In today's technology-focused world, every industry needs skilled professionals who know how to maintain systems, develop applications, and manage everything in between.

Computer science jobs can be found in nearly every sector and every field, and by earning a degree in computer science, you could set yourself up for a lucrative career in a growing industry. A 2018 report by the National Association of Colleges and Employers noted that computer science majors start out earning, on average, $66,005—a starting salary second to engineers ($66,521).

If you're looking for a well-paying job in an evolving field, a computer science degree could be the first step toward a fulfilling career. Here are five computer science jobs to consider.

1. IT project manager.

Between supervising teams, overseeing project timelines and goals, and providing technical advice, IT project managers have a hand in nearly every element of a company's technological projects. They coordinate schedules and budgets and guide employees to meet project goals.

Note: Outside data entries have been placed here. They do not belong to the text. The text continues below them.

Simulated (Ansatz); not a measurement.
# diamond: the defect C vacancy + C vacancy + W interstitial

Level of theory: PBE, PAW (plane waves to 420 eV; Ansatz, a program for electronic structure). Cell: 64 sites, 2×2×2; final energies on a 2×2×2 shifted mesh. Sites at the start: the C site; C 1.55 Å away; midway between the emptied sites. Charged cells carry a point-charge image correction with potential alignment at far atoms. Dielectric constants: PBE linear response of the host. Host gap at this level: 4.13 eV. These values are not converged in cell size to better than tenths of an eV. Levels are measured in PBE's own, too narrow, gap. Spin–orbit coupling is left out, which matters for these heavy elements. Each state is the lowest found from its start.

To be an effective IT project manager, you'll need technical knowledge of hardware and software, strong problem-solving skills, and solid data analysis skills, Project Manager says. You'll develop these skills—and more—in a computer science program through courses in web development, data management, and communications. Glassdoor estimates that the average annual salary for IT project managers hovers around $97,000.

2. Data scientist.

If you're good at analyzing data and statistics, a career as a data scientist could be right for you. Data scientists use communication, programming, and problem-solving skills to create and manage systematic analyses of information sets. According to Medium, data scientists frame and identify a problem, collect data, then process and analyze that data to fully understand the problem. Finally, they communicate their findings and proposed solutions to their higher-ups. Being good at statistics and analyzing data pays well: data scientists make about $117,000 a year, Glassdoor says.

3. Systems architect.

If building something from the ground up sounds more up your alley, consider a career as a systems architect. Systems architects develop networks or computer systems from scratch and then put processes in place to keep those systems running efficiently. To accomplish those tasks, they lean on a solid foundation in software, servers, security protocols, and hardware.

A computer science program prepares you for a systems architect career by training you in—among other things—computer architecture, scripting and programming, and data algorithms. As a systems architect, you'll get to express your scientific and creative sides and be paid well in the process: PayScale reports that systems architects make an average salary of nearly $109,000.

4. App developer.

App developers design and create applications for phones, tablets, and other devices and build the back-end processes that keep those apps up and running. According to Career Explorer, app developers work with data scientists and graphic artists to engineer the software behind applications, and they use their knowledge of coding languages like CSS and Java to manage and maintain the app and ensure it continues working without any hitches. App developers make nearly $69,000 a year, according to PayScale.

5. Video game designer.

Designing video games gives you the freedom to flex your technical and creative muscles. According to Career Explorer, video game designers bring games to life by developing the plots, characters, and visual design for those games. But narrative and visual development isn't all that a video game designer does; they also build the scripting and algorithms that sustain the game on the back end, and they test the game with focus groups and benchmarks and adjust the code as necessary. Being paid to play can be fun and lucrative: PayScale says that video game designers make just north of $64,000 a year, on average.

Preparing for computer science jobs.

A bachelor's degree in computer science is the key you need to open up any door in the IT field. The program trains you in the fundamentals of information technology and allows you to specialize in a specific area, such as security, systems management, or data analysis.

Landing a computer science job is just the first step. With the right degree and experience, you could be climbing the IT ladder straight into the corporate suite.